Minutes, xmlWG, March 14, 2001

Federal CIO Council XML Working Group
Draft Meeting Minutes, March 14, 2001
American Institute of Architects Board Room

Please e-mail corrections to these minutes to Laura Green of LMI at lgreen@lmi.org.

Mr. Owen Ambur, co-chair, convened the meeting at 9:00 a.m. at the American Institute of Architects. Mr. Ambur introduced teleconferencing to the meeting and said it was available on a first come first served basis with a maximum of 15 callers. Attendees utilizing the teleconferencing capabilities were asked to access the presentations at http://xml.gov/presentations.htm.

Attendees then introduced themselves.

Announcements

Daniel Bennett announced a conference scheduled for April 25, Congressional Applications of XML (COAX). It will include Legislative Branch, Government Printing Office (GPO), and other agencies’ government documents. The sponsors invite representatives from the Executive and Judicial Branches to attend. It includes lunch and vendors such as Lexis-Nexis and KPMG will be present. The full conference announcement is available at http://www.citizencontact.com/legalxml/conferenceletter.htm. Contact Mr. Bennett directly at daniel@citizencontact.com for additional information.

Presentation: "What is XML Schema?"

This presentation is available on-line at http://xml.gov/presentations.htm in PowerPoint or HTML.

Mr. John Evdemon of XML Solutions, McLean, VA conducted the first portion of the presentation. Mr. Evdemon’s presentation concentrates on the World Wide Web Consortium (W3C) Extensible Markup Language (XML) Schema, Schemas relationship to Document Type Definitions (DTDs), and concludes with some information on Namespaces. Mr. Evdemon kicked off the meeting by inquiring, "How many people are currently using XML?" About half the audience raised their hands. Then he asked if anyone was using XML Schema and two people raised their hands.

W3C XML Schema

XML Schema is an information modeling language for XML developed by the W3C. XML Schema is one of many schema languages (e.g. TREX, RELAX) that use XML as their syntax. This presentation concentrates on the W3C XML Schema model. Mr. Evdemon explained the various uses of the word "schema".

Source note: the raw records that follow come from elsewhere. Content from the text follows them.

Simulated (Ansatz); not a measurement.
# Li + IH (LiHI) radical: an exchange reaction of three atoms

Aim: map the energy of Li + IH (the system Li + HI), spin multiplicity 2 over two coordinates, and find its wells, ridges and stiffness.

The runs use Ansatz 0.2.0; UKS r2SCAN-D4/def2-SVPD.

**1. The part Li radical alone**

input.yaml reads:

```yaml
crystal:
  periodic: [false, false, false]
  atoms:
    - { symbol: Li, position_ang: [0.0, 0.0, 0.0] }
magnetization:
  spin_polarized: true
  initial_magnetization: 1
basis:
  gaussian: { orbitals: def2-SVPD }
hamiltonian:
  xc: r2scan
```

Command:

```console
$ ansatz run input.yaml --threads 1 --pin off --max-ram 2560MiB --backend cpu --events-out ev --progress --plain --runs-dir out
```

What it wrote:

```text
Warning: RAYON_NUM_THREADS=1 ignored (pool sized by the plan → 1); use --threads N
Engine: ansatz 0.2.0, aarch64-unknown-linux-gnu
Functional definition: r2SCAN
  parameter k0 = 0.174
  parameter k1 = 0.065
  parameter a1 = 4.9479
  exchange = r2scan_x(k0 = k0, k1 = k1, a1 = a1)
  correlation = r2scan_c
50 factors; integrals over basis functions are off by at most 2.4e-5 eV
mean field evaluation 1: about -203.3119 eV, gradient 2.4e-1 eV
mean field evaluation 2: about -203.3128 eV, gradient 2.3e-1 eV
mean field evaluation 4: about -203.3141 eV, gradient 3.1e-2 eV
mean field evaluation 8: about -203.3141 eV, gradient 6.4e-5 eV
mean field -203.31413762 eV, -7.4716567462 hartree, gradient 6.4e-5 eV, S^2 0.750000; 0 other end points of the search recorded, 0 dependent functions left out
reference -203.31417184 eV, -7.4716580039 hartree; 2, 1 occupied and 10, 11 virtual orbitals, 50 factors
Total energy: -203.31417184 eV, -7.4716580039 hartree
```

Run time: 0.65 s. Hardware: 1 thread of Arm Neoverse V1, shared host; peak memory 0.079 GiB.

Schema (uppercase) - refers to the W3C XML Schema
Schemas (uppercase and plural) - refers to one or more XML vocabularies (e.g. xCBL, CXML, BizTalk, IFX, etc.
schema (lowercase) - refers to an information model; can be a DTD or Schema; may also be a relational database schema

The W3C XML Schema has all the functionality of DTDs plus some additional features, one of which is data typing. Schema for Object-Oriented XML (SOX), developed by Commerce One, and eXternal Data Representation (XDR), developed by Sun Microsystems, were developed in order to encompass data typing into schemas. XML Schema incorporates ideas from both of these languages and it allows the user to create custom tags (e.g. USPostal Code or International Postal Code). XML Schema is well-formed and supports more complex data types, whereas DTDs do not support data typing.

XML Schema is not yet fully recommended by the W3C. It is still risky to implement; but it should be used for prototypes and now is a good time to start learning it. The Candidate Recommendation is comprised of the following parts:

XML Schema Part 0 - Primer
XML Schema Part 1 - Structures
XML Schema Part 2 - Data Types

[Editor’s note: two days after this presentation, the W3C released XML Schema as a Proposed Recommendation.]

XML Schema compared to DTDs

DTDs enforce a structure with element and attribute names. XML Schema enforces both structure (content model validation) and data types (data type validation). Content Model Validation checks order and nesting of elements (similar to today’s DTDs). Data Type Validation checks the element for valid type and range (e.g. month element must be between the numbers 1 through 12). While DTDs see everything as a string with the exception of enumerated attribute lists. Schema can extend existing data types and can help offload some of the coding that is currently done in other places.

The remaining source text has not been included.